Crawford & Company Announces 2Q Results
Staff Report From Metro Atlanta CEO
Tuesday, August 4th, 2015
Crawford & Company, the world's largest independent provider of claims management solutions to insurance companies and self-insured entities, today announced its financial results for the second quarter ended June 30, 2015.
The Company's two classes of stock are substantially identical, except with respect to voting rights and the Company's ability to pay greater cash dividends on the non-voting Class A Common Stock than on the voting Class B Common Stock, subject to certain limitations. In addition, with respect to mergers or similar transactions, holders of CRDA must receive the same type and amount of consideration as holders of CRDB, unless different consideration is approved by the holders of 75% of CRDA, voting as a class.
Second Quarter 2015 Summary
- Revenues before reimbursements of $304.4 million, up from $288.2 million for the second quarter of 2014
- Net income attributable to shareholders of $4.1 million, down from $10.5 million in the same period last year
- Diluted earnings per share of $0.08 for CRDA and $0.06 for CRDB, after special charges
- Diluted earnings per share of $0.14 for CRDA and $0.12 for CRDB on a non-GAAP basis, before special charges
- Americas segment achieved 10% operating margin target during second quarter 2015
- Broadspire segment delivered 10% revenue growth with operating earnings up over 100% as compared to the 2014 period
- Incurred special charges of $4.2 million due to the ongoing implementation of the Global Business Services Center in Manila, integration costs for the GAB Robins acquisition, and restructuring activities in the EMEA/AP and Americas segments, all designed to reduce future costs
- Overall corporate results were also negatively impacted in the 2015 period by a lack of weather-related claims in the U.S. and EMEA/AP, the expected runoff of certain large projects in Legal Settlement Administration, and an increase in our effective tax rate
Mr. Jeffrey T. Bowman, chief executive officer of Crawford & Company, stated, "The market backdrop continued to be challenging through the second quarter given the persistent absence of claim volumes in the global property and casualty insurance industry, driven in part from a lack of severe weather. This environment has driven a further shift in our business to lower margin, high volume claims in the U.S., and has had a pronounced negative impact on our EMEA/AP operations. We are aggressively managing our business to drive margin expansion in this difficult operating environment, having implemented several cost reduction plans in the first quarter, as well as continuing to develop our Global Business Services Center in Manila. We are beginning to realize the benefits of these initiatives as our Americas segment achieved their operating margin target of 10% in the second quarter, and we expect our EMEA/ AP operations to show margin expansion over the second half of this year."

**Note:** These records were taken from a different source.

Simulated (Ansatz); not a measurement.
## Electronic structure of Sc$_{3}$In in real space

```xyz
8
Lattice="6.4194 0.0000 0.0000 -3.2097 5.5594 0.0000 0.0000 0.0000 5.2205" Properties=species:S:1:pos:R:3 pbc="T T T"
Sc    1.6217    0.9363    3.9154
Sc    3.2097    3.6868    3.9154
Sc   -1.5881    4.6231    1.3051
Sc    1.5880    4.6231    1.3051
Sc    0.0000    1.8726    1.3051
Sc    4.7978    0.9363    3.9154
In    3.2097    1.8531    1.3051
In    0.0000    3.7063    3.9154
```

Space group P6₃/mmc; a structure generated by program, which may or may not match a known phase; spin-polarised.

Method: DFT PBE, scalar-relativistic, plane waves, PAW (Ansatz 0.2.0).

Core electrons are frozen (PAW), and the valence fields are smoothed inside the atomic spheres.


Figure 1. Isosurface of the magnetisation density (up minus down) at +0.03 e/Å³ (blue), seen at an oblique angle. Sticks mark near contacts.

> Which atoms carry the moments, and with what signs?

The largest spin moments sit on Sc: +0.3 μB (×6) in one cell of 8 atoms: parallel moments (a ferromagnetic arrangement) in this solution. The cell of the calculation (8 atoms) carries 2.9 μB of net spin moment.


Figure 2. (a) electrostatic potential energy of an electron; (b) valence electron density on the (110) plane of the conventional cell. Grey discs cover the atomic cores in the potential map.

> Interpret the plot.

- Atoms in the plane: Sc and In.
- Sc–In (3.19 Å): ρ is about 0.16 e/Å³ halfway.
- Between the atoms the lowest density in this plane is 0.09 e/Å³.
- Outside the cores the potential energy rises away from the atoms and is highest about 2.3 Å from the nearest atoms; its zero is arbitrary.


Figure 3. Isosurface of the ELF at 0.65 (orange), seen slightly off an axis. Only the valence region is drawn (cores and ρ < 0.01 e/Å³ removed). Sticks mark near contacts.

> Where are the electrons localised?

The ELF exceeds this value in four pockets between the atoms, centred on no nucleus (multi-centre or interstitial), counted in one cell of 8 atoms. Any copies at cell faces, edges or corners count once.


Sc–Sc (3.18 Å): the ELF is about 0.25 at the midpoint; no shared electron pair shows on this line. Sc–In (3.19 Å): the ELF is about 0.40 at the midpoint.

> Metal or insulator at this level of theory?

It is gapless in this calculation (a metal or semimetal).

"Our Broadspire segment continued to perform well this quarter delivering 10% revenue growth with operating earnings more than doubling year over year. We are adding new accounts in the core workers' compensation arena and are gaining traction with our recently announced disability product," added Mr. Bowman. "Our Legal Settlement Administration segment continues to work through the run off of a few large cases which remains a headwind to our results that will continue through the balance of the year. We are pleased with how this transition is being managed in terms of operating profitability and are also encouraged with the progress being made in the mass tort marketplace."
Mr. Bowman concluded, "While I am disappointed with our results for the first half of the year, the progress that we have made realigning our cost structure provides optimism about where our Company is heading. Our cost reduction plans, when complete, should enable our businesses to achieve their operating margin targets in this high volume, low value claim environment. Looking forward, we are positioning our Company to create long-term shareholder value by focusing on profitable growth and leveraging the Company's numerous global resources."